Meeting the Jordanian foreign minister in Amman last week, Fadwa Barghouti, wife of jailed Palestinian terrorist Marwan Barghouti, announced the launch of an international campaign for the release of her husband.
The campaign, called “Freedom for Marwan Barghouti, the Mandela of Palestine,” is scheduled to be launched in Europe, Latin America and South Africa by “solidarity groups” in the next few months. It will attempt to put pressure on the international community for the release of the convicted Fatah leader, who was arrested by Israel in 2002 and is currently serving five life terms for planning three terror attacks during the Second Intifada that killed five Israelis.
At the meeting, Foreign Minister Ayman Safadi reiterated Jordan’s support for the Palestinian cause and expressed his appreciation for the “struggle and sacrifices” of her husband.
Fadwa Barghouti’s trip to Amman is the latest stop in a lobbying tour that took her to Cairo two weeks ago to meet with the secretary general of the Arab League, Ahmad Abu al-Ghait, and previously included meetings with Egyptian Foreign Minister Sameh Shoukry in March and with Russia’s Deputy Foreign Minister Michael Bogdanov.

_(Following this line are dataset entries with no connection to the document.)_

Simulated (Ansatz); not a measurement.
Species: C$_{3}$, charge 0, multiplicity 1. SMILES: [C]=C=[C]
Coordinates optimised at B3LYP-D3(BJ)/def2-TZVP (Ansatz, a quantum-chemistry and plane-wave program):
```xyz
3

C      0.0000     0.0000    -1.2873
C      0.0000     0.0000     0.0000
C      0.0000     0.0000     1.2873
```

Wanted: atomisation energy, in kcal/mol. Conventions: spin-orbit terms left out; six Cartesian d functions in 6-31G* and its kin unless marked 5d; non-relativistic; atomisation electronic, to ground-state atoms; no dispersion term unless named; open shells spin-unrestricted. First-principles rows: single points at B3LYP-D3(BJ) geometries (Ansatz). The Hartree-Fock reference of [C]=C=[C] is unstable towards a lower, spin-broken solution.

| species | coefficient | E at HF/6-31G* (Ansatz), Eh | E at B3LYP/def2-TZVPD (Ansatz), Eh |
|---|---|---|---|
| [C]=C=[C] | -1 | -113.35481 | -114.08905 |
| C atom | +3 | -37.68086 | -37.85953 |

Barghouti supporters within the Fatah party said to the Haaretz daily (Hebrew) that the only chance for his release from prison was for international pressure to be brought to bear on Israel, since a prisoner exchange deal is nowhere in sight; hence Fadwa Barghouti’s tour to lobby the international community to become involved.
Marwan Barghouti, 64, is often touted as one of top candidates to succeed octogenarian Mahmoud Abbas as leader of the Palestinian Authority. He is especially favored by the younger generation, who perceive him as untainted by the PA’s corruption and collaboration with Israel. The latest series of meetings held by his wife were intended to consolidate international support for his possible future candidacy.
According to a recent poll by the Palestinian Center for Policy and Survey Research, Barghouti would win by a large margin against candidates from both his own party Fatah and against Hamas leader Ismail Haniyeh, making him an appealing choice for a large swath of the Palestinian electorate.
Palestinians have known no other leader than Mahmoud Abbas since he took power in 2004 following the death of Yasser Arafat, even though his term officially expired in 2009. Elections that were scheduled to be held in 2021 were canceled by the PA leader, who blamed Israel for allegedly refusing to allow East Jerusalem Palestinians to vote. Observers believe Abbas has avoided holding elections for years due to fears of defeat.
The question of who will replace the aging president has been debated for years in local, regional and international circles. There is unanimous agreement that the decision on the successor will be made internally inside the Fatah movement.
Israel and the US have an obvious interest in the outcome of that choice, and have expressed a clear preference for Hussein al-Sheikh, 61, a more moderate figure than the combative Barghouti. Al-Sheikh has risen swiftly through the ranks of the Palestine Liberation Organization to be appointed in 2022 as secretary-general of the executive committee of the PLO.
But Al-Sheikh is perceived by many Palestinians as an agent of the Israeli occupation, given his close ties with Israeli officials.
Another frontrunner is Mahmoud Aloul, 73, deputy chairman of the Fatah party. He is considered part of the old guard of the Palestinian leadership, and is expected to pursue the same policies and strategies as Abbas, namely that the Palestinians should stick to “popular resistance,” and not “armed struggle,” according to Bishara Bahbah, vice president of the Washington-based US-Palestinian Council.
Second-tier candidates to the leadership include Major General Jibril Rajoub, 69, secretary general of Fatah’s Central Committee; Majed Faraj, 61, the head of the General Intelligence Service; current prime minister Mohammed Shtayyeh, 65; and Mohammed Dahlan, 61, a former Fatah chief and security minister exiled to the United Arab Emirates after falling out with Abbas. Each one of the candidates has his own network of supporters in the Palestinian territories.
In two recent meetings in Turkey and Egypt, the PA and Hamas agreed to launch a reconciliation process that would eventually lead to a unity government. The conclusive statements have not been followed by a practical roadmap, and according to some Palestinian commentators, they are unlikely to bear any tangible results.
Observers agree that if no decision on a successor is made within Fatah and among Palestinian factions before Abbas’s demise, the West Bank is likely to fall into chaos, with competing armed militias fighting each other for supremacy.